Tuesday, June 14, 2011

Cockroaches

We live with a certain number of cockroaches in our house here at the Outpost. (Perhaps no-one will ever visit us again, now that I’ve admitted that openly!) Anyhow, living with those roaches brings many challenges. Cover the food. Beware in the morning if you’ve left dirty dishes out overnight. Check your boots before you put them on each day. Tuck the mosquito net in REALLY tightly around your mattress. My family all knows what it means when they hear me give a certain horrified shriek---that’s just Mom finding out that she put on her pants with a roach in them. No big deal. (The rest of them manage just fine without the shrieking.)

Mind you, it’s not that we share our house willingly. We spray poison, which often seems to harm us more than the cockroaches. Kimberly and cousin Lena have had ‘roach sleepovers’ where the purpose for staying up late was to hunt roaches, armed with flashlight and deadly knife. Of course, the 5 cent bounty we put on each dead roach carcass encouraged such sleepovers.

So, we do try. Flyswatters are placed in strategic locations around the house, so that if any poor roach dares to come out of hiding in the daylight, he will at least be properly scared back into invisibility! At times it seems that our efforts are fruitless. The cockroaches live freely outdoors, and should we be so blessed as to kill every single one in our house one day, I’m convinced that in the night a new horde would move in through all the cracks and crevices in our wooden plank floor and walls.

But recently we’ve found a new challenge in sharing our house with the little beasts. When we returned from furlough last year, Kevin rejoiced in the newly installed electricity and bought a beautiful brand-new laser printer. (I bet you can tell where this is going…) While I’m not blessed with a lot of technological know-how, it’s quite apparent that the laser printer uses heat to stick that black powder on the paper, somehow in the correct form of letters and pictures. (I won’t elaborate further, since that’s the extent of my knowledge, anyhow.) Combine that nice warmth with lots of little hiding places, all nicely packaged in a black plastic case, and presto! You’ve got a recipe for a cockroach’s favorite habitation.

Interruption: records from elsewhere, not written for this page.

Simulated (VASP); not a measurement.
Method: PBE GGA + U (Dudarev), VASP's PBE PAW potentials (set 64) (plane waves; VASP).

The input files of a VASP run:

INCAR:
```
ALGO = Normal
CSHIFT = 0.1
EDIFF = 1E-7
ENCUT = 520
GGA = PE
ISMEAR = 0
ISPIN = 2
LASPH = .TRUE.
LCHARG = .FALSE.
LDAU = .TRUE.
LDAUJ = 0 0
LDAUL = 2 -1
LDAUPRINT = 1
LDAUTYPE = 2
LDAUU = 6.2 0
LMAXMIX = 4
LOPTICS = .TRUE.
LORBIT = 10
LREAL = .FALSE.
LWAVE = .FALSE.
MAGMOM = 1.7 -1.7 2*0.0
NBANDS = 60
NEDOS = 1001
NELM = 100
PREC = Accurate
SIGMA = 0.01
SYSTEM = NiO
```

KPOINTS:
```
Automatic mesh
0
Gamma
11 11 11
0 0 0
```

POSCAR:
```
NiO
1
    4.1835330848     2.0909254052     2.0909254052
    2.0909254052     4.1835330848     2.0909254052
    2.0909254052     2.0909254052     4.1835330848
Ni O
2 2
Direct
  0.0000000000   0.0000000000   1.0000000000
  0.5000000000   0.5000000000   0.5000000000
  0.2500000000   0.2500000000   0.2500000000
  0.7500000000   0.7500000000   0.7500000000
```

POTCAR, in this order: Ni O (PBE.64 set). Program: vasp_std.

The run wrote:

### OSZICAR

The first time one came through the roller, squashed all over the paper….well, it wasn’t a pretty sight, but we could live with it. I mean, one just gathers all the legs and appendages from everywhere, right onto the paper, and wads the whole thing up straight into the trash can. It was when the copies started coming out with a long blank streak that we got more concerned. It didn’t work very well for literacy classes to have one blank streak down the center of the paper. Hand writing in the missing numbers and letters got old really quickly. So we began the investigation, suspicious that the blame lay with those pesky roaches again. Sure enough, two weeks later, we found the problem—a cockroach’s innards had smeared in exactly the wrong place, across the window where the laser shines down on the roller.  Okay, so once found, we fixed that. Of course, during the extensive investigation, in which we did everything the warranty said not to, we managed to knick a little chip in one of the important rollers, so that now each copy comes out with some little funny black spots on it. Sigh. Well, we can live with the black spots, as long as the blank section is now gone!

And so continues our battle with the little scurrying critters. At this point we feel like we are winning. We’ve poisoned the critters, and we’ve figured out the most important places to clean the smears off. Wait, I smell something…what’s that? Oh dear, there’s a really bad smell coming out of the side of the printer….I hope it’s not melting wires or something. No, not the smell of wires melting, …no, it smells more like, wait, that’s definitely the scent of…yep, you got it. Cockroach on the grill!